He not only must hold
together a badly fractured party, but also steer it through an election
that pollsters say it is condemned to lose.
While polls showed that
Rudd, rather than Gillard, would make gains on the opposition Liberal
Coalition, led by Tony Abbott, many say that with federal elections only
months away it is now too late for him to close the gap on his rival.
A Newspoll
poll taken between May 31 and June 2 this year showed support for the
center-right Liberal Coalition at 46% while the center-left Australian
Labor Party trailed at 30% - one of its most catastrophic poll ratings
in decades.
Kevin Rudd sworn in as Australian PM
Australia's first female PM ousted
2012: Gillard & Rudd: Power struggle
For Australia's political commentators, however, Rudd's return is as enigmatic as his personality.
"Kevin Rudd is
resurrected, Julia Gillard's career is destroyed and Rudd has launched a
new crusade to halt the Tony Abbott bandwagon," veteran commentator
Paul Kelly wrote in The Australian newspaper.
"This is the dramatic
trifecta that pivots the 2013 election upon an unpredictable new axis.
In grim desperation the Labor Party has voted for its self-survival in a
bid to deny or cripple an Abbott government."
The political spill that
allowed Julia Gillard to take the leadership from him in 2010 was led
largely by the poor standing Rudd was held in by his own party. Until
his spectacular fall, he was one of Australia's most popular prime
ministers in living history.
Rudd was riding high in
the polls, having sidestepped the recession that hit most developed
economies in the 2008 global financial crisis and formally apologizing
to Australia's Aboriginal People for past abuses. A Mandarin-speaking
career diplomat, he played well on the international stage.
But when the tide turned
against him over his sudden change of policy on the Carbon Pollution
Reduction Scheme, Rudd -- who famously has no faction within a
notoriously tribal Labor Party -- was a hostage to the polls. As soon as
his popularity with the public began to sink, even marginally, Rudd had
few allies and the party rounded on him.
A chief task for Rudd
will be to mend his reputation for irritability, moodiness and
inconsistency that saw him loathed by his own party, observers say. To
many of the Labor Party faithful, Rudd's conservative work ethic and
vocal Christianity comes across as overly preachy and hard-edged.
"When we helped him win
the election in 2007 he got up on the podium in Brisbane and colossally
party-pooped everyone on election night saying: 'Right kids. Good job.
Have an early night because we have to get up early - we've got a lot of
work to do'," one former Labor Party strategist who did not want to be
named told CNN.
"Right then I thought 'Oh no, what have we done? We've voted in some kind of Baptist!'"

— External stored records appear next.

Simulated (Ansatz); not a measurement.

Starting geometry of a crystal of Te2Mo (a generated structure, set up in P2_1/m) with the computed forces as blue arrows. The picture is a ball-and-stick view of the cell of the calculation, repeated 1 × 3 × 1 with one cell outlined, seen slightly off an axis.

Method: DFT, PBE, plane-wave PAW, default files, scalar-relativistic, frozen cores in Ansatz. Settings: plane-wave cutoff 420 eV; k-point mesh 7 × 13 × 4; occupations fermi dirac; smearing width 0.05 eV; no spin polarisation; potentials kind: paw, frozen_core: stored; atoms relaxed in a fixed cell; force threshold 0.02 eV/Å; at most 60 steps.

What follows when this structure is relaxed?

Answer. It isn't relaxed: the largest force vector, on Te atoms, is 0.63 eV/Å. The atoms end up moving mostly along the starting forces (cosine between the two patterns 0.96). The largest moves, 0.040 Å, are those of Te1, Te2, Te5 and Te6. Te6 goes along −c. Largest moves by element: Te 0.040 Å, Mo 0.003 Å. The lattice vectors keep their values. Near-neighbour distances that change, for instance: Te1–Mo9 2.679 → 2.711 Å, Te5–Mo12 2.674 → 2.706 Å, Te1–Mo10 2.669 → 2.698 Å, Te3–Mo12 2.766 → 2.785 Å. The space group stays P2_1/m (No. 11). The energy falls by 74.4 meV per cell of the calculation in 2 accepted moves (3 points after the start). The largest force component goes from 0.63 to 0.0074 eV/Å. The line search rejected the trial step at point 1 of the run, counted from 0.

Labor has been dragged kicking and screaming towards its survival - but not an election victory
Dennis Shanahan
Dennis Shanahan
Rudd was known as an
intense networker even during his days as Director-General of the Office
of the Cabinet under the 1980s Queensland government of Wayne Goss -- a
position that arguably made him Queensland's most powerful bureaucrat.
"He showed his
control-freaky side even then by excluding others from Goss. He had an
inter-connecting office door from his office to Goss's that Labor Party
staff used to call 'the catflap'," the former party worker said.
His inability to
delegate meant that senior bureaucrats were often in the dark about
important areas of policy which were reportedly sometimes announced at
the last minute at press conferences.
"The Cabinet and ministers were gobsmacked -- that's when they moved in on him and installed Gillard," he said.
Rudd has made much of
his humble origins and a childhood brush with poverty -- a period that
saw his family for a brief stint homeless and living in a car. While
this may have endeared him to the nation, Labor Party staffers complain
that his background also makes him a cold micromanager who is unable to
share power.
Analysts now say that
whether he can claw back anything close to a victory at the federal
elections -- or even ensure the party's survival at future elections -
will depend on whether he can restore his reputation with his own party.
"Labor has been dragged
kicking and screaming towards its survival - but not an election
victory," said Dennis Shanahan, the political editor of The Australian
newspaper. "Kevin Rudd's return does not offer a real chance for an ALP
win, but Labor MPs have finally decided to do what they can for the
party to remain competitive federally in the years to come."